BRL: watching month-end currency futures for next trend
Flows in USDBRL toward month-end are telling as market liquidity tends to be concentrated on the front month contract. The Central Bank of Brazil (BCB) has a short USD 4.7bn futures position maturing this week. The market has been awaiting the BCB’s action to gauge their thoughts about the FX rate. If the BCB were to roll the full amount (i.e. sell USD at a future date, the market would interpret this as BRL positive). If BCB lets this position expire then it would indicate that the authorities have a near term floor for USDBRL. Our view remains that improving economic data should make the authorities more comfortable with USDBRL breaking below 2.00 and investors appear to be slowly converging to this view. Anecdotally, it appears hedge funds are letting their long USD positions expire and real money investors remain bullish BRL. Watch for upcoming economic data for signs of the incipient 2H economic recovery (IP and PMI on 1st August).
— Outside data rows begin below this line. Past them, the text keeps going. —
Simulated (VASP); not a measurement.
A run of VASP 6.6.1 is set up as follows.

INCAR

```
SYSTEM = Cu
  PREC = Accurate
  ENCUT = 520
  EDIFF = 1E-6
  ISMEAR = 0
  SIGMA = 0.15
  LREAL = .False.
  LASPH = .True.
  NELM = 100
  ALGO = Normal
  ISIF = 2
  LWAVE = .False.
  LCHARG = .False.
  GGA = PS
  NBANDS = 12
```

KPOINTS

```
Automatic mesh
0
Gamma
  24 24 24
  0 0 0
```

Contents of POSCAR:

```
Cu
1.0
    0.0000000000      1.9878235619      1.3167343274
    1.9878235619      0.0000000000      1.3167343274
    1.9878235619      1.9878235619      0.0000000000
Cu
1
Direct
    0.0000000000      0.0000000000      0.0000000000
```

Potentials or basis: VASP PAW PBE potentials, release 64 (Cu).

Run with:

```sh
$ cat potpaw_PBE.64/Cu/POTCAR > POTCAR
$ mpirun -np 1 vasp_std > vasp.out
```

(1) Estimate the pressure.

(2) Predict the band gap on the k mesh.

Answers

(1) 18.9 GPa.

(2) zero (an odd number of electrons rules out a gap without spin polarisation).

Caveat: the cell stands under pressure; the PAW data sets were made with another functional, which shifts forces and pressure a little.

CNY: expecting growth to accelerate in H2
The People’s Bank of China fixed the onshore USDCNY mid rate higher for 4 consecutive days, surging to a YTD high midweek. The fix did ease off into the weekend and against this backdrop we do not foresee CNY weakening significantly in the near term. We expect the Chinese economy to bottom out and growth to accelerate in the second half of the year, as the Flash PMI edged higher to 49.5 from 48.2 in June. The effects of a number of recent government policies to boost the economy seem to be filtering through. China has cut the RRR three times since the end of last year and also cut the benchmark lending and deposit rates twice since June. It has also increased loan growth, relaxed housing prices control, and embarked on new infrastructure projects across the country. The impending leadership transition also means that the top decision-making body in China is likely to focus on smoothing the handover with steady economic growth. Additional growth data this week includes PMI numbers.